Cultural fluency is the understanding and effective use of the hidden cultural currents of communication. It’s how effective communicators use the language to connect with others, how they break and transcend the rules, and how they feel and flow in communication.  It is an awareness of the ways culture operates in communication and conflict, and the ability to respond effectively to these differences.

These are not rigid universal grammar rules that can be easily mapped, but dynamic and subjective tendencies that are the essence of effective communication. They are the subtle aspects of the language that grammarticians trip over, and it’s why traditional, grammar-based methods are far from complete.

In its essence, cultural fluency is how communication is influenced by attitudes, body language, customs, and other intangible and often ambiguous aspects of communication that are not easy to perceive. It is complicated, multi-faceted, and multi-disciplinary, and it is generally unconscious. This is why English learners go to other countries to learn what can’t be taught via grammar.

But if you can find a way to learn and teach this stuff, it is dynamite for your English fluency. This guide will teach you an important aspect of the cultural fluency system that we teach every student here at Real Life English.

You may have learned many of these things already, but as you read, think about how you respond, and make these a part of your English today.

Survival Phrases and Cultural Fluency

Let’s start with the basic cultural fluency problems that MOST SPEAKERS OF ALL LEVELS still encounter:

How to communicate when you do not understand spoken English.
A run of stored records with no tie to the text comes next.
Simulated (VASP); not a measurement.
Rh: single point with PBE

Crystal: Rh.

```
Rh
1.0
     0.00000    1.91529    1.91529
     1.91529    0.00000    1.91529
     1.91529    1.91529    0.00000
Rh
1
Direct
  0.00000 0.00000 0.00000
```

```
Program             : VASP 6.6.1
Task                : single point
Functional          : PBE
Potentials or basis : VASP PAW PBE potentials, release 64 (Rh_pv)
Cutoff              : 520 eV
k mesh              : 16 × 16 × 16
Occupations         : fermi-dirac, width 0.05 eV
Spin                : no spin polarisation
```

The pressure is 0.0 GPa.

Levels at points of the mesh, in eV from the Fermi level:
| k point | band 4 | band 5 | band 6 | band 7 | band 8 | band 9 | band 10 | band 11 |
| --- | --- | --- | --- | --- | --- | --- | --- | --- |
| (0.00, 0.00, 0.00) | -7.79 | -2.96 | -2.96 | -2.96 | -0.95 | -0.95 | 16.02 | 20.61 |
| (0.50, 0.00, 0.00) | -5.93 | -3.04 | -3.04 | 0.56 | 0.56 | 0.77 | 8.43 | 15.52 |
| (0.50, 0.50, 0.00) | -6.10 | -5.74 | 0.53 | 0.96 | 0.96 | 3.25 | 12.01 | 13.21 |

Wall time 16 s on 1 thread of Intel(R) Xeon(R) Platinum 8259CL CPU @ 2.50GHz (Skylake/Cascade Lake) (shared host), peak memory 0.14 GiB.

We call these survival phrases, but I would like to emphasize that learners of all levels make these mistakes, including, believe it or not, a lot of non-native teachers. And I haven’t seen anybody do a good job teaching these.

Here’s a quick overview of the top 6 culturally indelicate responses English speakers/learners make when they don’t understand something.

You generally SHOULD NOT respond in the following ways in English:

  • “What?”
  • “I didn’t/don’t Understand”
  • “uhhh?” or some other sound
  • Confused/puzzled look
  • Body language expressing fear or frustration toward the speaker
  • Looking for help from another person (*beginners)

*The 1st video demonstrates THE INCORRECT use of cultural communication.

*The same conversation with the CORRECT use of cultural communication.

In brief, as an English learner, you should not use these responses because they are often consciously or unconsciously perceived as indelicate, abrasive, and they may unconsciously impede fluid communication. They can also make the person you are speaking to feel unnatural, and you might even seem rude/impolite.

Even though the above responses are technically grammatically correct, they do nothing to relax the conversation or help people connect with fluid communication.

So, while native speakers may communicate in the above manner occasionally, in specific situations, it is recommended that you use these until you have a deep cultural understanding of the language.

This lesson is going to explore an important aspect of the solution: SURVIVAL PHRASES.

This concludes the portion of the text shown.